At Bon-Ton, sales rose 3.1 percent. “We are encouraged by the sustained improvement in our sales trend, which began in August,” Tony Buccina, vice chairman and president of merchandising for Bon-Ton, said in a news release.

Other department stores did not fare as well. Sales declined at Dillard’s (down 8 percent), Neiman Marcus (down 6 percent), Stein Mart (down 4.9 percent), JC Penney (down 4.5 percent) and Macy’s (down 0.8 percent).

Teenage retailers posted the weakest results, with same-store sales declining 5.8 percent, according to Thomson Reuters. Sales fell at Abercrombie & Fitch (down 15 percent), Zumiez (down 8.9 percent), American Apparel (down 6 percent), American Eagle Outfitters (down 5 percent), Limited Brands (down 4 percent), Hot Topic (down 2.6 percent), Children’s Place (down 2 percent) and Wet Seal (down 1.3 percent).

Of course some teenage clothing chains bucked the trend as they have for the last several months, including Buckle (up 4.3 percent) and Aéropostale (up 3 percent). The Gap, which is in the midst of a turnaround, posted a 4 percent increase.

Simply put, what we saw in the above article was the ‘silk purse from a sow’s ear—a-la-shotgun approach to create a fake ‘feel good’ news story. It’s somewhat interesting to observe how they included upscale retailers at the end of the article. The ‘well-compensated’ aren’t the ones who got thrown under the bus when the economy went sour…

So what do you think good citizen? Is this ‘news item’ what caused today’s markets to closed at plus 205 points today? Guess what? The extra 15 points put the market back over the magical 10,000 point mark! Isn’t that just freaking wonderful!

But wait a minute good citizen… let’s have a peek at tonight’s second offering to see if this news is truly more delightful than the cherry picked retail data…
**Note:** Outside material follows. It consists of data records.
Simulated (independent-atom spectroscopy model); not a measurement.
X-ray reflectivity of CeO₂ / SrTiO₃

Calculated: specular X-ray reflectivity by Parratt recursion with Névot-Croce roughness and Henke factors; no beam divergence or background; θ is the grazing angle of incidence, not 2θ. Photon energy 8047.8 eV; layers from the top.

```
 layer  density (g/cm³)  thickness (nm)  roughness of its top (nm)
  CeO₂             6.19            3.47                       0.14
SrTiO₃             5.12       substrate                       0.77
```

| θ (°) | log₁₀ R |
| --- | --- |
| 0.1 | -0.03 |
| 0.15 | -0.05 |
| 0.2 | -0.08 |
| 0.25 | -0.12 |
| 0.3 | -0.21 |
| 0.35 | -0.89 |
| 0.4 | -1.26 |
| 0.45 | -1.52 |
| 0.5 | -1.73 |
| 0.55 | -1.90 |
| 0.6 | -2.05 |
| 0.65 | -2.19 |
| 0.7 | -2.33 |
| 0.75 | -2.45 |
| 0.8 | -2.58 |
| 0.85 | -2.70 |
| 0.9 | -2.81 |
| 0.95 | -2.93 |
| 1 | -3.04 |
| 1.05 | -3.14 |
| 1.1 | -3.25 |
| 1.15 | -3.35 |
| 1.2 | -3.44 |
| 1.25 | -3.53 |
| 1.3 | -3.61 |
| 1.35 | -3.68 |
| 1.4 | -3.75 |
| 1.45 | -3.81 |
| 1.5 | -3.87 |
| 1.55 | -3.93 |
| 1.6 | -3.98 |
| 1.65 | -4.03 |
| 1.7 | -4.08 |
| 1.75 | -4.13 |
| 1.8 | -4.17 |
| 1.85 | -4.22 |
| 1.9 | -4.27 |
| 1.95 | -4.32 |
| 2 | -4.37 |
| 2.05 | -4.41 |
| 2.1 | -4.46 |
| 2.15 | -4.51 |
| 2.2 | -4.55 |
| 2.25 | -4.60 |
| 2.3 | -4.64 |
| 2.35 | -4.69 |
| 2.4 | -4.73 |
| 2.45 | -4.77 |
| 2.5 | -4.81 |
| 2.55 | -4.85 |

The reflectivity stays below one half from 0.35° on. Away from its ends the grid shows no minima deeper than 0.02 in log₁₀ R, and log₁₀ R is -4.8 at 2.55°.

Labor Report Helps Send Wall Street Higher
Published: November 5, 2009

Stocks opened sharply higher on Wall Street on Thursday after a report showed a bigger-than-expected decline in workers seeking unemployment benefits.

The Labor Department said the number of newly laid-off workers filing claims for jobless benefits fell to 512,000 last week, the lowest level since January. Economists had expected 523,000 new claims. [STOP right there…this data isn’t scheduled to be released until Friday…and for the next two months it is subject to ‘revision’…and the weekly figures have been overwhelmingly revised…upwards, for the past six months.]

The report offered investors hope that the government’s monthly report on unemployment on Friday might be better than expected. Economists expect the unemployment rate to have risen to 9.9 percent in October.

The government also reported Thursday that productivity grew in the third quarter at the fastest pace in six years while labor costs continued to drop. [Neither of these reports are ‘positive’ good citizen because of how the results were achieved…the increase in productivity is the result of ‘cost reductions’, usually realized by downsizing ‘headcount’ until it is in line with customer demand…if labor costs are dropping as well it merely means overall payroll is getting smaller, which sort of calls bullshit on the ‘uptick’ in retail sales claimed in the previous article…]

In early trading, the Dow Jones industrial average was up 122.43, or 1.3 percent, at 9,924.57. The broader Standard & Poor’s 500 index was up 1.1 percent, while the technology-heavy Nasdaq composite index was up 1.5 percent after Cisco Systems forecast increased revenues. [Early as in ‘before the opening bell’ as the European offices of US investment firms bought nearly a trillion dollars worth of stocks…for no good reason; except to make the rich, richer…at the expense of everyone else, naturally!]

Overseas, Asian markets fell overnight, while European shares were mixed in afternoon trading after central banks left their interest rates unchanged. The Bank of England also said it would pump more money into the economy after news last week that the country remains in recession.

The Federal Reserve said Wednesday that it would keep its own interest rates low for “an extended period.” The statement accompanying the central bank’s rate decision noted that housing activity has picked up in recent months and that consumer spending appeared to be growing, albeit slowly. [Yeah, how fortunate are we that population growth, while economically detectable, is still slow…so the hosers can claim were seeing economic growth when it isn’t really there.]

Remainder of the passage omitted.